Newscasters Take Hard Look At Their Business
A documentary on the state of television news today paints a withering portrait of an industry seduced by sensationalism and willing to sacrifice quality for the bottom line.
The eye-opening aspect of The History Channel’s “Embattled Witness” is its sources: some of the biggest names in the broadcast news business.
Listen to “Today’s” Katie Couric describe how she feels trying to sweet-talk a tabloid celebrity into an appearance on her show.
“Sometimes I’m thinking, ‘I want to hurl,”’ she said.
Or Lesley Stahl of CBS concede that she’s occasionally pressured to talk on the air about a story she hasn’t thoroughly reported. “It’s frightening,” she said.
Or veteran CBS newsman Morley Safer: “There is generally a lowering of standards about what we see on the air.”
The cranky journalists aren’t quite what producers had anticipated when they set out to prepare the final installment of the cable network’s six-part series on broadcast journalism, which airs Thursday at 8 p.m. EST.
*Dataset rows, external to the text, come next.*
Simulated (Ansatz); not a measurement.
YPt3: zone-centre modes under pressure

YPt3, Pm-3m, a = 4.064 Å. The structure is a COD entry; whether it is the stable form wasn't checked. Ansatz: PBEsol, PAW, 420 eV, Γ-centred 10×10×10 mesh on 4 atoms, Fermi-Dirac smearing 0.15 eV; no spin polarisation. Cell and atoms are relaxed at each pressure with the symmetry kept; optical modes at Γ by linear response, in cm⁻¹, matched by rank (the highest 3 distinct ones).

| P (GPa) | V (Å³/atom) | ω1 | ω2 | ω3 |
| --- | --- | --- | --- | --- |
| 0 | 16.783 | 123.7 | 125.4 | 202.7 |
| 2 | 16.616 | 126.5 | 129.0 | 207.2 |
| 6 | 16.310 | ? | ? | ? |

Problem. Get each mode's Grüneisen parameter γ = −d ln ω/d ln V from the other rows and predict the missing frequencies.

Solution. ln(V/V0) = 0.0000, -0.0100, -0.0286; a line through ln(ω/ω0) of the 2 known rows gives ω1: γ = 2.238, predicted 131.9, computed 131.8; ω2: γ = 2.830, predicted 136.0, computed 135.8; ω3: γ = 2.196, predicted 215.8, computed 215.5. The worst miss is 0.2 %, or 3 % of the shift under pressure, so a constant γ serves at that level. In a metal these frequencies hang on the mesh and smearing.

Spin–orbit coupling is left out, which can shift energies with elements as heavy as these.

The documentary traces how ratings-obsessed local news programs and new “tabloid” television shows like “A Current Affair” combined to change the way news has been covered by the network news divisions.
The traditions of journalism, the narrator grimly intones, are “under siege.”
Twenty years ago, the big networks would have ignored people like Tonya Harding, John Wayne Bobbitt, Joey Buttafuoco and Robert Chambers. Now they join in on the story.
Robin Dorian of “A Current Affair” said it struck her how the landscape had changed when she saw Connie Chung and Diane Sawyer chasing after Harding.
“Inside Edition’s” Deborah Norville, who used to host the “Today” show, offers a damning assessment.
“I am in the singularly unique position of having been at two major networks on their biggest shows, and now working in syndication,” Norville said. “I have ridden both ponies’ backs. And I can tell you there’s not that great a difference.”
Local news is depicted as so dependent on ratings that focus groups essentially decide what is covered. The result is a focus on more lurid tales - “If it bleeds, it leads,” is the credo - at the expense of topics that are more important but make for eye-glazing television.
These local stations “refuse to cover the news. They cover what I would call distractions,” NBC’s Tom Brokaw said. Government news isn’t covered unless there’s a scandal.
“It’s not about journalism,” he said. “It’s about filling up air time. They don’t make the investment in strong reporting.”
Hearing Brokaw talk may bemuse some viewers. His nightly news program has recently become No. 1 in the ratings with an approach that de-emphasizes government news in favor of longer lifestyle pieces. Some traditionalists dub it “news lite.”
“Embattled Witness” concludes on a hopeful note for the future, although the only evidence it seems to offer is the natural swing of a pendulum.
“I sense that we are now coming back from a dangerous precipice where we might have gone over and done the funny farm, and just done the three-headed cow and Elvis at the supermarket … coming back to a more steady, more sober look at events,” said ABC’s Sam Donaldson.
Donaldson’s attitude, though, hints at the most nagging aspect of this documentary.
“Embattled Witness” effectively illustrates the trends in television news but does so from a pedestal. It’s hard to shake the paternalistic tone - we know what kind of news is best for you and you’re not getting it.
It’s a dangerous attitude and one of many reasons why consumers are looking beyond traditional sources for their news.
Diane Sawyer puts things in perspective. The ABC News star has ridden many ponies herself, from probing investigative pieces to that excruciating interview with Michael Jackson and Lisa Marie Presley.
“I think we can call it good, bad, we can think about it,” Sawyer said. “Won’t make any difference. It’s about human nature. In the end, we’re saying people shouldn’t be interested in what people are interested in.
“But they are,” she said.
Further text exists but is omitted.